Some African politicians broaden the gap between rich and poor.



African politicians often comment about the need to narrow the financial gap between first and third world countries but how many of them actually implement that same policy in their home countries?


How can anyone take the leaders of a country seriously when they talk about narrowing the gap between rich and poor but give themselves a 50% wage increase while in the next breath offer the workers only 7%.


Are they such poor mathematicians?

Politicians empower themselves

"You can fool some of the people some of the time
But you can not fool all of the people all of the time" - popular saying

Many African (and foreign) politicians broaden the gap between rich and poor due to their own greed.



Are policies of narrowing the gap between rich and poor only empty words to score political mileage or spur foreign investment; or is it a mere smoke screen to hide racial employment laws or land invasion practises? Perhaps politicians are just liars or poor mathematicians?


The truth of the above assumption is revealed when one consider the recent policies surrounding employment laws and a country's history of land invasion management and that of the lives (or deaths) of those who occupied the land in question.


One can also compare the amount of money top management spent on themselves compared to their poverty alleviation measures.


How can any leader advocate narrowing the gap between rich and poor when they give themselves a more than a fifty percent wage increase while offering the workers less then 10 percent.

If they are serious about narrowing the gap they should give themselves a seven percent wage increase and offer the workers at the lower scale fifty percent.



Should the leaders of countries not rule by example?

Starving African feeds the glut of the world

Why should the best local food be exported while inferior produce is dumped on the African market. Why should Africans follow the first world trend? Do we not also deserve the best?

Why export food at all while 75% of Africans struggle to put decent food on the table?

Why should Africa need import food if we have enough to export?

The science for global intelligent farming exists. If all peaceful countries in Africa unite to create an African market according to the continent's needs, it would not be necessary for people to flog to the most southern point of Africa in a hope to escape starvation.

It is now the time for survival tactics while the rest of the world is still focused on making poverty a history.
Africa will have to prove that they are not merely global beggars but can and will become self sustainable.

This cycle of pouring investment into Africa will not last forever. We need to "
strike while the world's pockets are open"
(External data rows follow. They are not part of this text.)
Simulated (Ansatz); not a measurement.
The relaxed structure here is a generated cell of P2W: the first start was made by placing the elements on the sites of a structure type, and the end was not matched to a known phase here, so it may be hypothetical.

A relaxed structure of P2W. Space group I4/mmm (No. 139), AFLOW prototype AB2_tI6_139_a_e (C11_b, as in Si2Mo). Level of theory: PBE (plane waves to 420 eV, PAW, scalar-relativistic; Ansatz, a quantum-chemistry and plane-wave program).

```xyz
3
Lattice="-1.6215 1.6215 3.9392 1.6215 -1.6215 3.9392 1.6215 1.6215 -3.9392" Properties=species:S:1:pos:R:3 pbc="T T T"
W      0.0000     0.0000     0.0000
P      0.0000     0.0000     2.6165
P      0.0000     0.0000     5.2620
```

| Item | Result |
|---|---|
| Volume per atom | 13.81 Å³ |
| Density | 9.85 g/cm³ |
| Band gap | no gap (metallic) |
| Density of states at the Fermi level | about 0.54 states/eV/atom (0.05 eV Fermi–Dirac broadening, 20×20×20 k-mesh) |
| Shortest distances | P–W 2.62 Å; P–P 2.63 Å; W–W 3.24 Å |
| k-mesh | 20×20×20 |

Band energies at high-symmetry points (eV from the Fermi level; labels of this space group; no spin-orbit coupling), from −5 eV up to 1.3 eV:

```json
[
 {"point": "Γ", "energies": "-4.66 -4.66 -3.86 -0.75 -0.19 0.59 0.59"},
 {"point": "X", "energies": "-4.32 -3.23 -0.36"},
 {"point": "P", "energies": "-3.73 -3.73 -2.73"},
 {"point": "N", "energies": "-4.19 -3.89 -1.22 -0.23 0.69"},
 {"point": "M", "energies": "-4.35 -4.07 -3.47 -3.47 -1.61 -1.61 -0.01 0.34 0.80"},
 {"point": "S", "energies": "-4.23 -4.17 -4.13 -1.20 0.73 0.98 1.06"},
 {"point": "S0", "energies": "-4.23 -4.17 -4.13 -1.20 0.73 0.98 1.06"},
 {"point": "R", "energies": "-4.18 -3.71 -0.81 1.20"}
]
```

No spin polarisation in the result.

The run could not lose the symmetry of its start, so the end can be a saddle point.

Africa can not afford to wait for corrupt or war-torn African countries to restore harmony and peace. The countries who are ready to make poverty a history need to unite now to create global poverty rescue strategies.

Majority Rule in Africa




Opposition parties often create conflict and unrest by stirring the large group of "unthinking" public into violent action. It is often the politician that is able to deceive the public the most who gained power in the first place.

Sadly these same politicians often forget the very people who voted them in as soon as they are elected.

The "unthinking" public can be stirred to devotion, loyalty and peace if they experience their leader's efforts to improve their standard of living and protection.

In Africa it is the working (or unemployed) class who puts politicians in power. It is the same working class the opposition will use to topple him/her from power.

Caring for the needs of the workers and the unemployed is the best political move a politician can make.